Another book (suggested by Ann) which tended to prompt discussion of the history on which it centres - in this case the Spanish Civil War - rather than of its treatment of those issues or the book as a literary artefact. However, the unusual structure of this book is of great interest both politically and aesthetically.
It is constructed in three parts, the central one taking a different form and voice from those of the two sandwiching it. In the first part, titled 'Forest Friends', the first-person present-day narrator, who has the same name as the author, disarmingly and wittily recounts his own failures as both a fiction writer and husband, and relates how, in an attempt to resurrect his earlier career as a journalist, he ended up interviewing a writer and lecturer who happened to be the son of the deceased fascist and writer Rafael Sanchez Mazas, a founder of the original Falangist movement that first whipped up agitation against the Spanish Republican government in the 1930s. During the interview, Cercas relates, the son mentioned the fact that in January 1938, as the Republican troops were advancing near the French border, his father faced a firing squad at Collell but escaped the bullets and fled into the woods, hounded by Republican militiamen. As he cowered in a gulley, a Republican militiaman came upon him, but called to the others that there was no one there, and turned away, thus saving his life. Subsequently Mazas was given succour by a group of deserted Republicans, 'the forest friends'.

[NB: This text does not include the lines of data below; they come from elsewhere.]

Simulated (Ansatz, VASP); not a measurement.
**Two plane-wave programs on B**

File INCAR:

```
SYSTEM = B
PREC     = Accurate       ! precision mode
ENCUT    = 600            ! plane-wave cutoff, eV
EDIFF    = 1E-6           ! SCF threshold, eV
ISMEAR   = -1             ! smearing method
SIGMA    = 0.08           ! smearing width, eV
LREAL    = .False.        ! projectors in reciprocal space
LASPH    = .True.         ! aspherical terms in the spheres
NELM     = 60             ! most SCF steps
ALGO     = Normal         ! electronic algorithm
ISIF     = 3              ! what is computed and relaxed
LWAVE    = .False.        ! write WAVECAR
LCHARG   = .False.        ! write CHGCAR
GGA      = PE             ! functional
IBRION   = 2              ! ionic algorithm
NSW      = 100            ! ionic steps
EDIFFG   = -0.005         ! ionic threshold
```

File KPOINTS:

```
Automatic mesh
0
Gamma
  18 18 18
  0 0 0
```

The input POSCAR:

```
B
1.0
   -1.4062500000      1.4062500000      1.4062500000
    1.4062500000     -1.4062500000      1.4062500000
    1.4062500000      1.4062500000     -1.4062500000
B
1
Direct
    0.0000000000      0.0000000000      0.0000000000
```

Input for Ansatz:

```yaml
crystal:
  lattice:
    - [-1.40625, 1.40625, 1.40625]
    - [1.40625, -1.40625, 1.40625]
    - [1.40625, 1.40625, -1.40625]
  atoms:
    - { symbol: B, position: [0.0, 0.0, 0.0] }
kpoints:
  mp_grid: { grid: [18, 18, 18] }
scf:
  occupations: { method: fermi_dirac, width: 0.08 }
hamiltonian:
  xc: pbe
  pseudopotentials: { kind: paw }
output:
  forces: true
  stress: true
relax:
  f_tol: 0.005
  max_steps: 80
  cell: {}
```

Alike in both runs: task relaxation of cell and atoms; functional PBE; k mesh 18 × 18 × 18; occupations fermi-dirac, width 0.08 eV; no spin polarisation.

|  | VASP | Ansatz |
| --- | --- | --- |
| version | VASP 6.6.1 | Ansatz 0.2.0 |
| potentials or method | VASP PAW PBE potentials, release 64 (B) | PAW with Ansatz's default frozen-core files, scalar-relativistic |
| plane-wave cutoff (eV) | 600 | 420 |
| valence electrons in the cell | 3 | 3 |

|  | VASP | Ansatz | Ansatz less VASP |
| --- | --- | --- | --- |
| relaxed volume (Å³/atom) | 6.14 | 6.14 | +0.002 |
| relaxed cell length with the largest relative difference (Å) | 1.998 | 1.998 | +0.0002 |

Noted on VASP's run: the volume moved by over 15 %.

Cercas relates how, intrigued by this, he became curious about Sanchez Mazas and about the Civil War and its 'horrific stories' which 'till then I'd considered excuses for old men's nostalgia and fuel for the imagination of unimaginative novelists' - the pain of the Spanish Civil War, as Ann said, having since been largely buried in Spanish public consciousness. Cercas then relates how he followed up a series of connections and contacts resulting from a newspaper article in which he had recounted the incident of the firing squad, ending up speaking to some of those involved, including a son of one of the 'forest friends'. He came, he says, to understand that the story of the firing squad was well known after the war, when the louche, aristocratic Mazas lived off it as a famous personality and (inactive) politician. The question that then came to obsess Cercas was whether or not the story was true, and he reached a point where he knew he had to write a book about it, not a novel, but a 'true tale, a tale cut from the cloth of reality, concocted out of true events and characters'.
Part Two is different in mode. The confessional mode is dropped, and the section, titled 'Soldiers of Salamis' - a reference to the outnumbered Greeks who routed the invading Persian fleet in 480 BC, and the title of the book that Sanchez Mazas had told the 'forest friends' he would write about his time with them, but didn't - takes the conventional academic mode of a history. Beginning with an incident after the war that was related to Cercas by a son of one of the forest friends, in which Mazas intercedes on behalf of his imprisoned former forest companions, and hinging on the whole firing-squad and forest-friends episode, it is an account of the life and career of Sanchez Mazas, an anatomisation of the muddled politics and loyalties of the Spanish Civil War and its aftermath, and a meditation on the involvement with a violent movement of a cowardly and aesthetically conservative mind.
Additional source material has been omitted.